AndresPMD/StacMR

Training data

aleks73337 opened this issue · 6 comments

Hello!
I downloaded flickr30k dataset from kaggle, I searched all google, but I can't understand how to create the dataset for training your model. Can you pleese provide fully prepared archieve with all data for training?

Hello @aleks73337,

I added the full datasets with the OCR tokens ready for training. It consists of Flickr, Textcaps and CTC. You can download it here:

https://drive.google.com/file/d/1K66sBXZ9XcfDke7pg8DBmA8nBpnp-z9r/view?usp=sharing

However, you can obtain the features by running your desired OCR and visual regions extractor, similar to the approach taken by the Bottom-Up and Top-Down Attention for Image Captioning and Visual Question Answering paper: https://arxiv.org/abs/1707.07998

You can find various implementations of this Faster R-CNN trained on VG for this matter.

Thanks for your interest in our work.

@AndresPMD, thank you so much! Pleese don't close the issue, I'll try to use your data soon and maybe will have any questions. One more time, thank you!

@AndresPMD, Hello! Can you pleese explain me how to create my own ocr_feats file? If you can, send me script that you used for it. Thank you :)

@aleks73337 ,
Sorry, at this moment I don't have the script the extract the scene-text from an image. You could you GoogleOCR or any other free repo in Github to do so.

The ocr_feats that I provide are obtained from the GoogleOCR API and fasttext embedding. However, this repo includes the json annotation file for the CTC-Dataset. With this annotation file, you can map each image file to a specific split (train, test, val). You will need to run an OCR on top of these images. If you desire you can do it for Flickr30k as well since TextCaps provides the scene-text in the dataset annotations.

The ocr_feats_file is just the text contained in an image. The text proposals are sorted according to the confidence level, and only the top 20 proposals are used. For each detected word, a word embedding was used. You can just embed each word with Word2vec, GloVe, Fasttext, BERT, etc.

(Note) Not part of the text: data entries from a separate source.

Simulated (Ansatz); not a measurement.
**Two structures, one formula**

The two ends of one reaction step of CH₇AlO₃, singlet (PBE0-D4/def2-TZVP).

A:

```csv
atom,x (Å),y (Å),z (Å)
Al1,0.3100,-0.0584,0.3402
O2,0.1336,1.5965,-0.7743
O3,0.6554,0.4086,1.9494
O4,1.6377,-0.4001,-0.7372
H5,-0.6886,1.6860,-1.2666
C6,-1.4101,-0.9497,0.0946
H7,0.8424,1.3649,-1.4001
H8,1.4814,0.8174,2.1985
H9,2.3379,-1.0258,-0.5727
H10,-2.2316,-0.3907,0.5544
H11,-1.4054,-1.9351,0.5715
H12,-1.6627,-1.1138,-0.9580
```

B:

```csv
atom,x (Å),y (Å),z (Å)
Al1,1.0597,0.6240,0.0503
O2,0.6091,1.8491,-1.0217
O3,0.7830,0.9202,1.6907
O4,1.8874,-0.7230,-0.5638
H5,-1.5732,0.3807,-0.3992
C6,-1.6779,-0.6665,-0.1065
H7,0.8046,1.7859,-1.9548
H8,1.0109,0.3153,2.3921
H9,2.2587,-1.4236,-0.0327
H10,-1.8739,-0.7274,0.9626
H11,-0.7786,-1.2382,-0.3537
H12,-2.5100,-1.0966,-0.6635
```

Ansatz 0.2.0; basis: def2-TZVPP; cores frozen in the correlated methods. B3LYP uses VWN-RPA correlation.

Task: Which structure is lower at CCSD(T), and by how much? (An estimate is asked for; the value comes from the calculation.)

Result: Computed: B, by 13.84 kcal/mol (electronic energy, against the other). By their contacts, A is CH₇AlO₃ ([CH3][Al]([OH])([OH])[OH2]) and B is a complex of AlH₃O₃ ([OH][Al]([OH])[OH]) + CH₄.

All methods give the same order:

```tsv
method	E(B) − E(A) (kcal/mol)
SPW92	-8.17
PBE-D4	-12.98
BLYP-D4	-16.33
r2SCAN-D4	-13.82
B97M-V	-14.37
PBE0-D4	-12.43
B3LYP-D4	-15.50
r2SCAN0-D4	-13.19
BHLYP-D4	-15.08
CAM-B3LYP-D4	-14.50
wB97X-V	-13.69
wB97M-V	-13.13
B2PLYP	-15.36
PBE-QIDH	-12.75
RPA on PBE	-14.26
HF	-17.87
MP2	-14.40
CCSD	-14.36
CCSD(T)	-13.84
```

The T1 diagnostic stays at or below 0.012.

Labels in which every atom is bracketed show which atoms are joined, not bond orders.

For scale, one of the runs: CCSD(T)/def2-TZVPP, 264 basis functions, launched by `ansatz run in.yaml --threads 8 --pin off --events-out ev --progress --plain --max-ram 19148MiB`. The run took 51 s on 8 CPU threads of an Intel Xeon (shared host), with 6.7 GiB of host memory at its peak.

Similarly as if you were working with region level features, you will need to store the features as a npy array of shape (top_proposals, word_embedding_dim, datasplit_size), eg in the case of the CTC_train split (20, 300, 5000).

@AndresPMD, thank you! I'll try :)

@AndresPMD, is there any prebilded classes for OCR? How can I map OCR with image annotations? Can I use another feature extractor for example YOLO 5 without any mistakes?